How to learn Handling Categorical Values for Data Cleaning in Data Analyst for free

Who this is for

Data Analysts and learners who need to clean datasets with text categories (like country, channel, device, plan). You will turn messy labels into consistent, model-ready features.

Prerequisites

Basic familiarity with spreadsheets or Python/pandas (nice to have, not required).
Know the difference between numerical and categorical data.
Comfort reading small tables and following step-by-step procedures.

Learning path

Before: Missing values handling, text normalization, and deduplication.
This lesson: Detect, clean, and encode categorical values safely.
After: Feature scaling, feature selection, and data splits for modeling.

Why this matters

Real analyst tasks rely on accurate categoricals:

Marketing: Compare conversion by campaign channel or region.
Product: Analyze churn by subscription plan and device type.
Finance: Classify expense categories and flag anomalies.
Operations: Forecast demand by store type or supplier.
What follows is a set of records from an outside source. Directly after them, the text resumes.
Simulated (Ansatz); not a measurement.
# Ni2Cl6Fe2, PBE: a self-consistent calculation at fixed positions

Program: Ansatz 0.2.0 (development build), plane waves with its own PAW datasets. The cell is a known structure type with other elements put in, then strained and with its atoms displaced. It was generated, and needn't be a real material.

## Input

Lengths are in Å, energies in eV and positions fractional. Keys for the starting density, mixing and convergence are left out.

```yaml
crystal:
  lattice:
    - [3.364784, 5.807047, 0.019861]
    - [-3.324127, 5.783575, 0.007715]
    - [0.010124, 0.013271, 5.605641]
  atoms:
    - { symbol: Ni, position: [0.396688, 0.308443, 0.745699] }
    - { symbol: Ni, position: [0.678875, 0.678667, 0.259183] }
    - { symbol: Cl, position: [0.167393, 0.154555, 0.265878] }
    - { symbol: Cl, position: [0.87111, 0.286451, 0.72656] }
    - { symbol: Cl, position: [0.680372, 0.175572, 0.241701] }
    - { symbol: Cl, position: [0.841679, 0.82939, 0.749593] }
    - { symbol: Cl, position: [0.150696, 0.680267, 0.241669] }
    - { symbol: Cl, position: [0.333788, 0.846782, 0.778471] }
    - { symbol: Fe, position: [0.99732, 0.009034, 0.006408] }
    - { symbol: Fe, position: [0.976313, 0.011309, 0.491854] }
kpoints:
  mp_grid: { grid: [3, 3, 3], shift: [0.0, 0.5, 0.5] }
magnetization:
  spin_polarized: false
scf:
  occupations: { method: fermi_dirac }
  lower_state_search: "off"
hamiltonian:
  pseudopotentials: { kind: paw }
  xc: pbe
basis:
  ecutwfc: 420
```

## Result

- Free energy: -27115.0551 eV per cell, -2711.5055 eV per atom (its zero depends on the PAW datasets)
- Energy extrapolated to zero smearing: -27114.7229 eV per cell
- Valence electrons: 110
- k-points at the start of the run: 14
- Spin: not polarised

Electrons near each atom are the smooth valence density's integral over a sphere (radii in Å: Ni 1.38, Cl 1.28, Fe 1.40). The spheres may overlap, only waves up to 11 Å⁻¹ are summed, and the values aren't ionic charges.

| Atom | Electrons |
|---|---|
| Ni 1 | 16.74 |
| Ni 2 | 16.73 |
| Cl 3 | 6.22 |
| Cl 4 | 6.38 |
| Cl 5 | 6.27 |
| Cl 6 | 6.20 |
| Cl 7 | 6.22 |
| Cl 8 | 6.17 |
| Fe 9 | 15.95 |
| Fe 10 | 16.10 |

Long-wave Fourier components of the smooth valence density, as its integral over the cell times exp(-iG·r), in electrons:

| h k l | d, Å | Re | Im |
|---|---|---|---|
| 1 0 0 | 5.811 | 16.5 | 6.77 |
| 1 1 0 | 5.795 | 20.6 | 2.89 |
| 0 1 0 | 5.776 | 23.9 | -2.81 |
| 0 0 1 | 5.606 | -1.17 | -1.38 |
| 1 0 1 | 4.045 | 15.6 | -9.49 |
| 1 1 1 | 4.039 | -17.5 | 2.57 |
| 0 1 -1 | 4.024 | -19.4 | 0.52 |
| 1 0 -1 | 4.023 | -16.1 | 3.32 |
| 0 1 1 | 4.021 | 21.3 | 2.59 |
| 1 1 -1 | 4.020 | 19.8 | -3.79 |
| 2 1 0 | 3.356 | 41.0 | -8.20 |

Wrongly handled categories lead to broken dashboards, misleading averages, and biased models. Getting this right is a high-leverage data cleaning skill.

Concept explained simply

Categories are labels that describe groups (e.g., "iOS", "Android"). Some have order ("Low", "Medium", "High"), others don’t ("Red", "Blue"). Algorithms need numbers, so we convert categories into numeric form without losing meaning or creating fake order.

Mental model

Imagine a set of labeled bins. First, make labels consistent (same spelling and case). Next, decide if bins are ordered. Then, turn bins into numbers carefully: use separate lights (one-hot) for unordered bins, or a ladder (ordinal codes) for ordered bins. For many tiny bins, bundle tiny ones into an "Other" bin so the system stays stable.

Core decisions

Type: Nominal (no order) vs. Ordinal (has order).
Cardinality: Few categories vs. many categories.
Downstream use: Dashboard summaries vs. statistical models vs. tree-based models.

Quick rules of thumb

Nominal + few categories: One-hot encode (optionally drop one column for linear models).
Ordinal: Map to ordered integers (e.g., 1–5).
High cardinality: Consider frequency encoding, target encoding (with leakage-safe folds), hashing, or grouping rare levels into "Other".
Unknowns/missing: Keep a distinct category ("Unknown" or "Missing") rather than dropping rows.

Step-by-step workflow

Profile: List columns that are categorical. Check unique counts, most frequent values, and missing rate.
Normalize text: Trim spaces, unify case, fix common typos (e.g., "U.S.A" vs "USA").
Define type: Mark columns as nominal or ordinal. Write the intended order for ordinal columns.
Handle rare/unknown: Decide a threshold (e.g., categories < 1% frequency) to group into "Other"; create an explicit "Missing"/"Unknown" where appropriate.
Choose encoding: One-hot for nominal small-cardinality; ordinal mapping for ordinal; frequency/target/hashing for high-cardinality.
Fit on training data only: Save mappings from training; apply to validation/test. Use fold-based statistics for target encoding to avoid leakage.
Validate: Spot-check with simple group averages and counts. Ensure no unexpected categories are dropped silently.

Worked examples

Example 1 — One-hot encode a nominal column

Column: channel = {"Email", "email ", "Social", "Paid", null}

Normalize: lower-case, trim: {"email", "email", "social", "paid", null}
Add Missing category: replace null with "missing"
One-hot encode: create channel_email, channel_social, channel_paid, channel_missing
Optional for linear models: drop one column (e.g., channel_missing) to avoid perfect multicollinearity

Why it works

Nominal categories have no order. One-hot keeps information without implying rank.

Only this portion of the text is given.